Measuring the flow of water at Nioghalvfjerdsfjorden

In northern Greenland, there’s a large region of ice that flows unusually quickly. Only discovered in the 1990s from studying satellite images, this feature is called the NorthEast Greenland Ice Stream (NEGIS). While typical speeds of the moving ice outside NEGIS are meters per year, NEGIS itself accelerates toward the coast, moving at hundreds and eventually over a thousand meters per year.

Nioghalvfjerdsfjorden is a deep fjord in northeastern Greenland. The name refers to its latitude and literally translates from Danish as “79 Fjord”. Owing to the difficulty of pronounincing “Nioghalvfjerdsfjorden”, many non-native Danish speakers refer to it and the nearby glacier simply as “79 North.”

schematic map

Schematic representation of the flow of water around the 79NG ice tongue

79 North is one of the places that NEGIS reaches the ocean. When fast moving ice flows into the ocean, rather than breaking off it sometimes spreads over the water forming a semi-enclosed ice shelf cavity underneath a floating ice tongue. Once this happens, a large surface area of ice is in contact with the ocean and extensive melting can occur. How the resulting melt water influences the local ocean circulation and what controls the heat fluxes toward the glacier are difficult questions to answer. For 79 North, an additional complication is that there are actually two openings to the ice shelf cavity at 79 North: one from Dijmphna Sund to the north, and one to the south near Norske Trough1. There is very little bathymetrical data from the area, which makes it difficult to determine how water will flow around the cavity.

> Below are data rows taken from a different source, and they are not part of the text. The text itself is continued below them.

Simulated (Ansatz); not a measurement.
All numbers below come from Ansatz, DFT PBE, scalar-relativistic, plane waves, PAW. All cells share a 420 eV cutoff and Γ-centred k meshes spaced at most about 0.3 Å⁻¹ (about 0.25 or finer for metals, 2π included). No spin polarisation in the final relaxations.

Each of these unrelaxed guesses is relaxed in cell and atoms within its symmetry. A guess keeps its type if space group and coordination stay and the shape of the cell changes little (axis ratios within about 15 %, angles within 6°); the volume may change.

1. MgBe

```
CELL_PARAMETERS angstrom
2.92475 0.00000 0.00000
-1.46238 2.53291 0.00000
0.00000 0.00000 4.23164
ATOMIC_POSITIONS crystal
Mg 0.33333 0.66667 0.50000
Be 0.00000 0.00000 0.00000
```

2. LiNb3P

We recently published a paper2 that uses data collected from the MV Arctic Sunrise a few years ago to try to answer these questions. Glacial melt water leaves a distinctive signature in ocean water, partly because it’s very cold, but also because it’s very fresh compared to the ocean. By looking at nearby temperature and salinity measurements, Fiamma Straneo and I were able to infer the depths in the water column where different kinds of glacially modified water mix and drift away from the glacier.

Rift. Crdit Nick Cobbing

Rift in the 79 North ice. Photo credit Nick Cobbing

Furthermore, new data reveals a shallow topographic sill in Dijmphna Sund that likely impedes flow from the continental shelf to the ice shelf cavity. There is still very little data from the southern entrance, so we turn to hydrography to make educated guesses about the circulation pattern. In Dijmphna Sund, we find water that is more glacially-modified than we find in the cavity. This result leads us to believe that water must flow into the cavity from the south, and then out through Dijmphna Sund.

Finally, we made some rough estimates of how quickly the water in the cavity could be replaced by new water form the continental shelf. This is important because ocean heat from outside the fjord is required for submarine melting. To do this, we drew inspiration from the oceanography of estuaries. In an estuary, a fresh river flows into a brackish coastal body of water. The fresh water drives an overturning circulation by mixing with saltier and denser water while spreading buoyantly. The strength of the exchange flow at the estuary mouth can be estimated by knowing the salinity difference between the incoming and outgoing water and the volume of fresh water entering the estuary from the river.

A fjord is a type of estuary. In this case, we don’t really have a good estimate of the volume of water entering from the glacier because an unknown amount flows in beneath the glacier from NEGIS. We can, however, estimate how much melting occurs at the shelf based on surface flux divergence1,3. Using the thermodynamics of melting, we applied a temperature-based analogue to the estuarine equation. What we found is that the entire ice shelf cavity volume could be replaced in under a year. This means that we expect the properties of the water in the cavity, and therefore the melt rates, to track variability on annual to interannual timescales.

There’s still a lot of work to be done. What I’m working on now is understanding exactly how ocean variability affects the the ice tongue, and searching for observational evidence for it. As more data becomes available in the near future, we’ll be able test these ideas further.

1 Mayer, C., N. Reeh, F. Jung-Rothenhäusler, P. Huybrechts, and H. Oerter (2000), The subglacial cavity and implied dynamics under Nioghalvfjerdsfjorden Glacier, NE-Greenland, Geophys. Res. Lett., 27, doi:10.1029/2000GL011514

2 Wilson, N. J., and F. Straneo (2015), Water exchange between the continental shelf and the cavity beneath Nioghalvfjerdsbræ (79 North Glacier), Geophys. Res. Lett., 42, doi:10.1002/2015GL064944.

3 Seroussi, H., M. Morlighem, E. Rignot, E. Larour, D. Aubry, H. Ben Dhia, and S. S. Kristensen (2011), Ice flux divergence anomalies on 79north Glacier, Greenland, Geophys. Res. Lett., 38, L09501, doi:10.1029/2011GL047338.